It sounds like it's been a worthwhile day and I look forward to reading the accounts of the people who were there.

1 comment:

Andrew BOD said...


I am not a Lib Dem or Tory voter, but I've accepted this coalition and think it's the best that could have been done based on the election results.

I am however, getting fed up of all of the snipers, who have no alternative plan, and that goes for prominent Lib Dems as well.

I have three questions for these people which you might like to help with answers!

1. Is it not better for Lib Dems to be in government getting the experience of office and actually able to realise many party policies, than to be forever in opposition to the government of the day?

2. If full PR was the standard electoral system of the UK, what type of government do these Lib Dems think we would have to run with after every election? Coalition I think.

3. If question 2 was a reality, would these same Lib Dems only ever consider coalition government with the Labour party? Are they not better IN the Labour party?

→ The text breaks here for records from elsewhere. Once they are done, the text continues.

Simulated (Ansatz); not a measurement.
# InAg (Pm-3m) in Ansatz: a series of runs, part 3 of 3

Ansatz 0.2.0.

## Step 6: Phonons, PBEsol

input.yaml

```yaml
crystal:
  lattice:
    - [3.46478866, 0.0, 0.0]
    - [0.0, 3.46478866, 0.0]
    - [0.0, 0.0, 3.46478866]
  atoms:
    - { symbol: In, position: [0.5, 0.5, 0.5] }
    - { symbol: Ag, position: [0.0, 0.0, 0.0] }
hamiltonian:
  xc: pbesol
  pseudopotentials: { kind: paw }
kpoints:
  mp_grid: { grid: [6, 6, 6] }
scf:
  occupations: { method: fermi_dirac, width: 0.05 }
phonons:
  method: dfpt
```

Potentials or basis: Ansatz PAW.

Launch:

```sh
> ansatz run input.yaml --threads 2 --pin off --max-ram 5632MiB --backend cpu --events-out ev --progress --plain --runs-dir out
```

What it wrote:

I have a great respect for Charles Kennedy but wonder about his motives in going to the Sunday press with his negative stance. Is he indicating that he would like another bash at Lib Dem leader if the coalition falls apart? Is he appeasing his Scottish admirers in the knowledge that Scotland voted anti-Tory? Or is he just shooting a warning to Cameron to make sure Lib Dem policies are being given a high enough priority? I'd like to think the latter, but if he answered the above questions we might find out a bit more.